MacroeconomicsThe last week of April saw the beginning of some pessimism and the likelihood of a season downturn in the market. This was confirmed on Mayday, when large-cap stocks fell nearly a percent amidst concerns  that slow or negative revenue growth were signs of a macroeconomic slowdown. Then the trend reversed on May 2 and stocks shot northward with strong expectations causing a market rebound.

A Mixed Macro Era

The upward movement in stocks was felt across the market, with large-cap and small-cap alike being lifted by the rising tide. The Dow Jones was up near a full percent to erase Mayday’s losses, and small-business, main-street oriented companies were the biggest winners, such as Build-A-Bear Workshop (BBW) and Yelp (YELP) leading the pack with 33% and 27% gains respectively.  This jump was largely the result of a couple of strong macroeconomic indicators. Firstly, joblessness is going down; a day after the ADP reported lower payroll growth than expected, the Labor Department announced that unemployment applications fell modestly and unexpectedly, putting into question the bad news from ADP on the 1st.
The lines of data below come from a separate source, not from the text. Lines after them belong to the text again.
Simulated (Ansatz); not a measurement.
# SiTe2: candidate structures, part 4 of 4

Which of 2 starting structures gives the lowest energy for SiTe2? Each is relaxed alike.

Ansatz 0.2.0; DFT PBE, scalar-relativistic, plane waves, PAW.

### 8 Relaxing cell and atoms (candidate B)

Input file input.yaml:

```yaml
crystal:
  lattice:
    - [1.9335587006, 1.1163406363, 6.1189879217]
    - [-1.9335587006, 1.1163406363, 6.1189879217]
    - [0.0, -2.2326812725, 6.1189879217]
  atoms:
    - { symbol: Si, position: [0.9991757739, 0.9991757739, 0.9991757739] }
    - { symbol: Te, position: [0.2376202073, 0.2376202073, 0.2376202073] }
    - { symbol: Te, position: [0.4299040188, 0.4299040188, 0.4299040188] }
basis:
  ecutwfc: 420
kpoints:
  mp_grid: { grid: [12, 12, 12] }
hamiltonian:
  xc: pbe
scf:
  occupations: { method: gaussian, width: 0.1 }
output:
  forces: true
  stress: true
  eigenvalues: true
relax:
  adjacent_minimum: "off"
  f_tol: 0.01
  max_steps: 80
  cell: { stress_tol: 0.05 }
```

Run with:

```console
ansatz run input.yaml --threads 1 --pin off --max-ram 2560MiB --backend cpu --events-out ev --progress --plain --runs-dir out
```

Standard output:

Bolstering this better job market is news that people are buying more cars. Manufacturers reported an 11% growth in car sales in April, as noted by AP News on the 1st. Car sales are usually an economic indicator because new cars are the kind of thing that people buy only when they feel confident that the economic environment is improving.  Indeed, Bloomberg’s own consumer confidence index rose to a 5-year high on the 2nd, seemingly confirming the sense that people are feeling financially more secure, which usually results in more spendthrifts and, in turn, more economic activity resulting in more growth.

Earnings Focus: High Tech and High Finance

To demonstrate the lumpiness of the economy, looking at recent earnings calls in two sectors shows just how much potential there is to win (or lose) by picking sectors carefully.  On May 2, Facebook (FB) showed stronger than expected revenue growth and strong earnings despite a 60% quarter-over-quarter increase in expenses. The stock surged over 5.5% the next day, but the strong
performance on somewhat mixed numbers also drove a number of other web-based tech companies higher. Pandora ( P) saw a 2% rise in prices after spiking above $15, AOL was up 5%, and Yahoo (YHOO) rose 2.75%.  Google (GOOG) rose a modest 1% to near its 52-week high and LNKD rose 3.5%, but fell over 10% in after-hours trading despite beating revenue and EPS expectations on the news of lowered guidance going forward – a warning sign for a fast-growth company. Still, the stock is up around 60% YTD.

Contrasted with the strong performance in these web-based high-tech firms, the bond-connected mREIT market was crushed on Wednesday as both American Capital Agency (AGNC) and American Capital Mortgage Investment (MTGE) posted big losses and saw 6% declines in after-hours trading. Big REIT firms Chimera Investment (CIM) and Annaly Capital (NLY) saw sympathetic slides. The losses in these specially-designed companies could result in dividend cuts and further losses, meaning the REIT market will be challenged when trading starts on Friday.

Such varied performance demonstrates the value of diversification to shield against the risk of a sector-wide decline, but it also shows an interesting conceptual development: at least short-term, capital-focused companies with low barriers to entry are getting hit while high-tech information-based firms are flourishing despite intense scrutiny, competition, and high expectations. Going forward, we may see another sector win as America takes the slow road to recovery, and investors will have to decide what that sector will be.